The result of (domingoenrich2024adjoint?) is stronger than sufficiency: within the family of generative SDEs sharing time marginals as \(\bar{X}_t\), the memoryless schedule is the only one guaranteeing convergence to Equation 2 for arbitrary reward functions. The memoryless schedule is the unique choice that preserves the relationship between velocity and score, enabling conversion to arbitrary noise schedules after fine-tuning.

The memoryless schedule is only needed during fine-tuning. After learning the control \(u\), the fine-tuned model (base drift plus control) can be converted back to a velocity field and sampled with any \(\sigma(t)\), including \(\sigma(t) = 0\).

With the memoryless schedule, we need to solve Equation 4. The adjoint method gives the gradient of the cost \(\mathcal{J}\) along a trajectory. The adjoint state is the sensitivity of the future cost to perturbations at time \(t\):

\[ a(t) = \nabla_{X_t} {\left[ \int_t^1 \tfrac{1}{2} \|u(s, X_s)\|^2 \, ds - r(X_1) \right]} . \tag{10}\]

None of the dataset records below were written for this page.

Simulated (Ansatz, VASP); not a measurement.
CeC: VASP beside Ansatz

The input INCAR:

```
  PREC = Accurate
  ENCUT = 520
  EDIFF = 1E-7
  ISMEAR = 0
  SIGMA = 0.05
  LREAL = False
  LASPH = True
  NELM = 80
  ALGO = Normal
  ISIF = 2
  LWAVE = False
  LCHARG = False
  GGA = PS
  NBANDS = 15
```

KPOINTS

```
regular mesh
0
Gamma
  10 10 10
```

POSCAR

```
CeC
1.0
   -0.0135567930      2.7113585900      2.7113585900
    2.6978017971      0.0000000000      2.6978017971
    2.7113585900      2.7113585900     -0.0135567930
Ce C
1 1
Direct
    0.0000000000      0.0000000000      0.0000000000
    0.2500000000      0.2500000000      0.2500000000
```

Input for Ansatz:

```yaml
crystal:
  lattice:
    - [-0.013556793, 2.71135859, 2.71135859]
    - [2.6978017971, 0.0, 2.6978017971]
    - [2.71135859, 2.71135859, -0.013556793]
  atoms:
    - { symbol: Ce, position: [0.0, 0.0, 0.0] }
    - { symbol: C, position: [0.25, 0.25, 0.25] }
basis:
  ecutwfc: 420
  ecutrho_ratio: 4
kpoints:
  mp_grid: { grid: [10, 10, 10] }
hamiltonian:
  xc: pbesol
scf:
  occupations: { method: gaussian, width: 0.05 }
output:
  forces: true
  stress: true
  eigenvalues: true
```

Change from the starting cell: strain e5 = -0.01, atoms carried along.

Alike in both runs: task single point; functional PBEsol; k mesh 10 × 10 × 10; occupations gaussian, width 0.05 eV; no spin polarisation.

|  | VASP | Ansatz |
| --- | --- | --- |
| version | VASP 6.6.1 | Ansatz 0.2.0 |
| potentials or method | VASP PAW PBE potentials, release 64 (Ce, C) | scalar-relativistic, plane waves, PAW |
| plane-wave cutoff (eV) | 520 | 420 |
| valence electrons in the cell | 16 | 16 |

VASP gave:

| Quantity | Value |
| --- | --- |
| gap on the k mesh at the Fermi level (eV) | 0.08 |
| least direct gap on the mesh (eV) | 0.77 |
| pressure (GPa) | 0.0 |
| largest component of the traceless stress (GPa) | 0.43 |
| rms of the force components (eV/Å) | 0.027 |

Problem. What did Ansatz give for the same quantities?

Applying the adjoint ODE from the adjoint notes to the controlled drift \(b + \sigma u\) with running cost \(\frac{1}{2}\|u\|^2\) and terminal cost \(-r\):

\[ \dot{a}(t) = - {\left[ \nabla_x b + \sigma \, \nabla_x u \right]} ^\top a(t) - \underbrace{u^\top \nabla_x u}_{\nabla_x(\frac{1}{2}\|u\|^2)}, \qquad a(1) = -\nabla r(X_1). \tag{11}\]

The conditional expectation \(\mathbb{E}[a(t) \mid X_t = x] = \nabla_x \mathcal{J}(u; x, t)\) is the gradient of the cost functional. Since \(u^\star = \sigma^\top \nabla V\) and \(V(t,x) = -\mathcal{J}(u^\star; x, t)\) at optimality, we get

\[ u^\star(t, x) = -\sigma(t)^\top \mathbb{E} {\left[ a(t; X, u^\star) \mid X_t = x \right]} . \tag{12}\]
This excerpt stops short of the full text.